Defensive linemen Jesse Aniebonam and Roman Braglio celebrate a sack during the Terps’ 35-17 win over USF at Capital One Field at Byrd Stadium on Sept. 19.
Roman Braglio has seen the West Virginia fan websites that mockingly compare Terrapins football players to celebrities, cartoon characters and athletes. He knows that the 60,000 Mountaineers fans packed into Milan Puskar Stadium on Saturday will be pining for a Terps loss.
And the defensive end remembers how the Terps’ most recent bout with their border-state rival ended. Braglio watched from the sideline as West Virginia kicker Josh Lambert’s 47-yard game-winner sailed through the uprights at Byrd Stadium last September.
“You kind of watch them run out on the field, and you sit there and watch,” Braglio said. “There’s nothing else you can do. Time’s up.”
During the week, coach Randy Edsall downplayed the Terps’ quest for revenge after last year’s heartbreaker, pointing out that this season’s squad differs from the 2014 group. Yet as Braglio reflected on the past, he seemed eager about Saturday’s contest.

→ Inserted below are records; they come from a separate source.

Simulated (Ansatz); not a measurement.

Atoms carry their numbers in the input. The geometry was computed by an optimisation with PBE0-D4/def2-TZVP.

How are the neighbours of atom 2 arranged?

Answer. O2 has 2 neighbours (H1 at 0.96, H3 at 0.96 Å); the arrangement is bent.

“Now it’s our time,” Braglio said. “Now it’s our time to go take that victory back.”
The Terps and Mountaineers have met 51 times since 1919, and the two teams often compete for the same local high school talent.
But the Terps (2-1) haven’t traveled to Morgantown, West Virginia, since 2012, so linebacker Jefferson Ashiru told his teammates what to expect from the rowdy environment. The Connecticut transfer was a redshirt freshman when the Huskies traveled to play the Mountaineers (2-0) in 2011.
“He said he had played them when [former West Virginia outside linebacker] Bruce Irvin was still there,” linebacker Jermaine Carter Jr. said. “And every time Bruce Irvin made a play, that whole crowd was yelling ‘Bruce.’”
Edsall did his best to replicate the raucous environment this week, blaring simulated crowd noise during practice. Saturday marks the Terps’ first road game of the season, after they captured five of their seven wins last year away from College Park.
“Anytime you go on the road, it creates an us-against-the-world mentality,” offensive coordinator Mike Locksley said.
Last year’s loss was a product of a larger theme: the Terps’ inability to contain spread offenses. First-year defensive coordinator Keith Dudzinski’s 4-3 scheme didn’t seem to help the Terps’ efficiency against Bowling Green on Sept. 12. The Falcons compiled 692 yards on 105 offensive plays and handed the Terps a 48-27 defeat. Plus, when the Terps met West Virginia last year, the Mountaineers scored 28 of the game’s first 34 points.
The Terps came all the way back, though, tying the game at 37 in the fourth quarter before Lambert’s field goal secured a Mountaineers victory. They also have confidence in this year’s offense to match a West Virginia attack that has scored more than 40 points in each of its first two games.
Wide receiver Taivon Jacobs, who recorded a 70-yard catch for his first career touchdown last week in the Terps’ 35-17 win over South Florida, expressed confidence in quarterback Caleb Rowe. The 6-foot-3 signal caller threw for four scores against the Bulls, the most since quarterback Danny O’Brien in 2010.
“We was injured together in the offseason last year,” Jacobs said. “We was in treatment together, so our bond got stronger.”
Before last year’s thriller, the Terps captured a 37-0 rout over the Mountaineers in 2013. But when Bovada Sportsbook released the spread for Saturday’s game, it listed the Mountaineers as 17-point favorites.
Edsall’s bunch knows they are considered the underdogs, and they know the West Virginia crowd is going to be loud. Jacobs said it’s the Terps’ job to be ready.
“They’re going to come out and try to hit us in the mouth,” Jacobs said. “And we got to be able to retaliate. We going to their hometown and their home field. They’re not going to let us just come out there and take an easy win.”